# Solving the Volume of an Object with Polynomial Functions

• April 23rd 2010, 01:13 PM
Xeaxy
Solving the Volume of an Object with Polynomial Functions
I've been stuck on a fairly difficult (well, for me at least) problem all day. It's concerning the volume in cubic feet of a CD holder:
The volume in cubic feet of a CD holder can be expressed as
$V(x) = -x^3 - x^2 + 6x$
or, when factored, as the product of its three dimensions, depth, height, and width. The depth is expressed as (2 - x). Assume the height is greater than the width.
The following are problems relating to the info above:
a. Factor the polynomial to find linear expressions for the height and the width.

b. Sketch a graph of the function. Find the x-intercepts. Explain what the x-intercepts represent geometrically.

c. Describe a realistic domain for the function V(x) and explain why you consider it to be realistic.

d. Find the maximum volume of the CD holder.
I've been doing a lot of problems like this in my Algebra 2 class, and I just need a simple explanation on what to do. I know how to graph a polynomial function like this, so (b.) shouldn't be a problem.
• April 23rd 2010, 01:55 PM
pickslides
Quote:

Originally Posted by Xeaxy
The volume in cubic feet of a CD holder can be expressed as

$V(x) = -x^2 - x^2 + 6x$

or, when factored, as the product of its three dimensions, depth, height, and width. The depth is expressed as (2 - x). Assume the height is greater than the width.

Are you sure the function is not $-x^3-x^2+6x$ ??

Quote:

Originally Posted by Xeaxy
a. Factor the polynomial to find linear expressions for the height and the width.

Firstly take out $x$ as a common factor, what are you left with?
• April 23rd 2010, 02:06 PM
Xeaxy
Quote:

Originally Posted by pickslides
Are you sure the function is not $-x^3-x^2+6x$ ??

Oops, you're right. I fixed it.

Quote:

Originally Posted by pickslides
Firstly take out $x$ as a common factor, what are you left with?

$-x(x^2+x-6)$

I think.

EDIT: I factored completely and it comes out to $-x(x-2)(x+3)$. But I'm still confused as to how that represents the depth, height, and width of an object.
• April 23rd 2010, 02:32 PM
pickslides
Quote:

Originally Posted by Xeaxy
EDIT: I factored completely and it comes out to $-x(x-2)(x+3)$. But I'm still confused as to how that represents the depth, height, and width of an object.
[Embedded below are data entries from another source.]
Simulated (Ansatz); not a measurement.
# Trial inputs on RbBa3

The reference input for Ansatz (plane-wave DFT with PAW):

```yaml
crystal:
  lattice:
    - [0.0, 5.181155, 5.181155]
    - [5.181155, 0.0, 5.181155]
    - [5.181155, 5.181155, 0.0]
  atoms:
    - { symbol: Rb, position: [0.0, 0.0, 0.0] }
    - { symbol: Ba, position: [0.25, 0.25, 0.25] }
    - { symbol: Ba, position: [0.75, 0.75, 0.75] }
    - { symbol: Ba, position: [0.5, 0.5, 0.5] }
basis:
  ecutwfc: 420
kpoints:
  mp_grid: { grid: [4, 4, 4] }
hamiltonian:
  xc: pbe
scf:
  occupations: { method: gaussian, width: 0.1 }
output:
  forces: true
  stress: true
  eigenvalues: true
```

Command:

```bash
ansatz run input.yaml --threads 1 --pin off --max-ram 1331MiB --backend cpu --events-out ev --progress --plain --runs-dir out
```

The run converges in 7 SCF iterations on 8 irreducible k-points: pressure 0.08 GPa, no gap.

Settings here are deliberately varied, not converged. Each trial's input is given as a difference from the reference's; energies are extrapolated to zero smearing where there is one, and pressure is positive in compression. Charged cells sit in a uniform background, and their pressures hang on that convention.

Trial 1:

It does look confusing because you have what looks like a negative dimension in $-x$

But they have given you a hint above in $d =(2-x)$

so $-x^3-x^2+6x = x(2-x)(x+3) ,x<2$
• April 23rd 2010, 02:38 PM
Xeaxy
Quote:

Originally Posted by pickslides
so $-x^3-x^2+6x = x(2-x)(x+3) ,x<2$

Ok. So is $x<2$ the domain?

Also, what do the x-intercepts represent geometrically?
• April 23rd 2010, 02:54 PM
pickslides
Quote:

Originally Posted by Xeaxy
Ok. So is $x<2$ the domain?

Not exactly $x\in (0,2)$

Quote:

Originally Posted by Xeaxy
Ok. So is $x<2$
Also, what do the x-intercepts represent geometrically?

The other intercept $x=-3$ is no use to us, we don't want negative dimension.

Look at a graph of the function. $V(x) > 0,x \in (0,2)$

These $2$ intercepts show where $V(x)=0$ we want to consider everything in between.
• April 23rd 2010, 02:59 PM
Xeaxy
Quote:

Originally Posted by pickslides
Not exactly $x\in (0,2)$

The other intercept $x=-3$ is no use to us, we don't want negative dimension.

Look at a graph of the function. $V(x) > 0,x \in (0,2)$

These $2$ intercepts show where $V(x)=0$ we want to consider everything in between.

Ok, everything makes a lot more sense now. Thanks so much!